"They have become callous and have given themselves up to sensuality, greedy to practice every kind of impurity. But that is not the way you learned Christ!—assuming that you have heard about him and were taught in him, as the truth is in Jesus, to put off your old self, which belongs to your former manner of life and is corrupt through deceitful desires, and to be renewed in the spirit of your minds, and to put on the new self, created after the likeness of God in true righteousness and holiness."
In Philosophy, transcendental arguments seek to elucidate the conditions for the possibility of some fundamental phenomenon. For example, Edmund Husserl engaged in transcendental phenomenology and his aim was to elucidate the conditions for the possibility of conscious experience. At one point he writes of the experience of listening to music; he observed that for humans to experience music as we do there must be a kind of remembrance of the note just passed as well as an expectation of the note immediately to come. Without such remembrance and expectation there would be no continuity to the sounds, they would be merely successive disconnected sounds and would not be music at all. And yet, neither our remembrance or expectation can be remembrance or expectation as typically conceived for the conscious activity of either remembrance or expectation would prevent the full experience of the present note or sound. Husserl therefore proposed retention and protention as the conditions for the possibility of the experience of music. Retention is the conscious mind's ability to let a note of music linger in the mind as successive notes are played and protention is the ability of the conscious mind to prepare itself for the successive note based on the experience of the present one.
The above cited passage from Ephesians prompts a transcendental question in my mind, "What are the conditions for the possibility of Paul commanding the believer 'put off your old self... and put on the new self'?" One may argue that Paul is simply using metaphor to describe the moral transformation that takes place in the person who believes in Christ. I believe it possible to understand Paul's words as metaphor, but I am lead by this passage to understand that Paul is referring to a profound existential or physical/metaphysical reality. Paul speaks of the old self as being "corrupt" while referring to the new self as "created after the likeness of God in true righteousness and holiness." The old self seems to be of a fundamentally different nature than the new self. I do not think it is adequate to understand Paul's words as merely metaphor, he seems to be speaking of a literal and deep transformation of the person as such.

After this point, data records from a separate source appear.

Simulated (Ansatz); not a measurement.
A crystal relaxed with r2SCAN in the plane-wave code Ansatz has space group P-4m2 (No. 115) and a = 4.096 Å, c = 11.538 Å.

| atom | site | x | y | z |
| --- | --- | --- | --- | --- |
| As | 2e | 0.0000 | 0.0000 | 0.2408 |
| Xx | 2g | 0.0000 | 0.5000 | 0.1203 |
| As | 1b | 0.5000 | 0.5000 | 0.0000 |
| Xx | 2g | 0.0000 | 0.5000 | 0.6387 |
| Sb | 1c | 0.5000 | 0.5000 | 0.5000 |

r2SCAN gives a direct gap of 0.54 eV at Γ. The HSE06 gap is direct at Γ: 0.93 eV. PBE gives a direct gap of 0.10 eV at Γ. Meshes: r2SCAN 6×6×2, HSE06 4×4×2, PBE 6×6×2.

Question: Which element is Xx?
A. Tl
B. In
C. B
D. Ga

We ask then, "What are the conditions for the possibility of a self being commanded to put off themselves and put a new self on?" It is first noticed that Paul's command is directed at the self or at selves. He assumes that his listeners are selves, persons, or moral agents with the capacity of self-reflection and understanding themselves as individuals. Paul addresses selves and in so doing assumes a conscious core to the individual, a zero-point of orientation, and a subjectivity with an identity which persists through time. Paul tells the selves (his listeners) to "put off your old self." What is a self but a self? Paul seems to be telling his listeners to put themselves off, to rid themselves of themselves. How is this possible? How can a self put itself off? I think of a shirt trying to take itself off of itself. Our conceptual imagery is brought to a halt. We enter paradox. We cannot conceive of what Paul means, and yet we still feel his command can be obeyed.
Paul continues by commanding the self (the self which is no longer a self because it has taken off itself) to put on a new self. With this second command Paul assumes that there is something continuous between the person who has taken off their old self and the person who is now expected to put on a new self. What is the continuity? Our intuition tells us that it is the self which gives the person continuity through time, but here this cannot be the case for Paul has already commanded the the self be put off. In addition, it is a NEW self which Paul commands the no-self (because of the old self being put off) to put on. If a person puts on a new self (especially after having put off their old self) is the person the same person? Our sense is that the self is the most basic thing to a person's identity and if the self is lost the person is lost. Paul does not take this sentiment into account. Paul assumes a person with an identity of some type to be continuous through this entire process of putting off the old self and putting on the new self.
If it is not the self which makes a person most fundamentally themselves then what is it? What makes me, me? Evidently I am not myself and yet I am. I feel that I am nothing over and above myself and yet there must be something which I am that is over and above myself. Maybe our concept of the self needs to be more fluid or more expansive?